Rather than go in some sort of order, I have just decided to write up topics as they appeal to me – I’ll end up at the end with the posts that I am least interested in, but that’s okay. So, I have this square Row 3, Column 4 of my square. For 2021, the Trick or Treat square focuses on Young Adult and Middle Grade books that are mystery, suspense, horror or supernatural.
I like to fill this square with a vintage-y YA horror selection, along the lines of Lois Duncan or Richie Tankersley Cusick. In past years, some of my YA/MG Halloween Bingo selections have included:
- Etiquette and Espionage by Gail Carriger
- Trick or Treat and Help Wanted by Richie Tankerley Cusick
- All the Bad Apples by Moira Fowley-Doyle
- The Name of the Star by Maureen Johnson
- One of Us is Lying by Karen McManus
- I Know What You Did Last Summer and Down a Dark Hall by Lois Duncan
I have read much less YA/MG in the last couple of years, but this is still a small sample of some of the juvenile books I’ve read for Halloween Bingo. Etiquette and Espionage is fun and steampunky, and set in a finishing school for Victorian girls with special talents in mayhem, assassination and espionage. All The Bad Apples is magical realism, and was one of my favorite books of 2019 – Fowley-Doyle’s perspective on the brutal history of misogyny and abuse in Catholic Ireland was very timely and completely absorbing. As an aside, I’ve read all three of her books, and have enjoyed each more than the prior.
The Name of the Star by Maureen Johnson, is set in London, at a boarding school. The main character, Rory, arrives from Louisiana, just in time for someone to begin re-enacting the Ripper murders from the 1880s. One of Us Is Lying by Karen McManus is basically a modernized version of The Breakfast Club, with murder. And it’s as much fun as that would imply, although I was underwhelmed by the ending.
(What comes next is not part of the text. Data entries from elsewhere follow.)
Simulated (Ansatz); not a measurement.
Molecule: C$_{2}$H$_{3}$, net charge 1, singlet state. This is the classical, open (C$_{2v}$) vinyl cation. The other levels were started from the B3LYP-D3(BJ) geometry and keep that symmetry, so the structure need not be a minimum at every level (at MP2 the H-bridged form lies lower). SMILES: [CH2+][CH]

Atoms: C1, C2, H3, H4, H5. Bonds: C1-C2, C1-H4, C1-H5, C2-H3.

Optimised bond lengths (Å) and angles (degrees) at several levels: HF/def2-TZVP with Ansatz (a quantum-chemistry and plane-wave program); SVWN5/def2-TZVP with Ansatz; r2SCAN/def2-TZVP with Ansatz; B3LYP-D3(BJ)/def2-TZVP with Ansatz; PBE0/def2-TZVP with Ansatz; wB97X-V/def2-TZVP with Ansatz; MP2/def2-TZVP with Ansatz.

Of the two Richie Tankersley Cusick books, Trick or Treat was definitely better than Help Wanted. They were both very 1980’s/1990’s tween horror. This isn’t my nostalgia – I am too old for them, and my kids are too young, but they are still fun. Lois Duncan, on the hand, is absolutely a nostalgia bomb for me. I still remember checking Down A Dark Hall out of my Junior High School library – it scared the bejeezus out of me. I Know What You Did Last Summer was another favorite of my tween years, and the 1997 adaptation, starring Sarah Michelle Gellar and Freddie Prinze, Jr. (who met on set and married 4 years later) is entertaining and has plenty of jump scares.
This year, I’m strongly leaning towards Mary Downing Hahn’s Deep and Dark and Dangerous . In the alternative, I might read a Point Horror or a Fear Street – Funhouse by Diane Hoh is particularly appealing.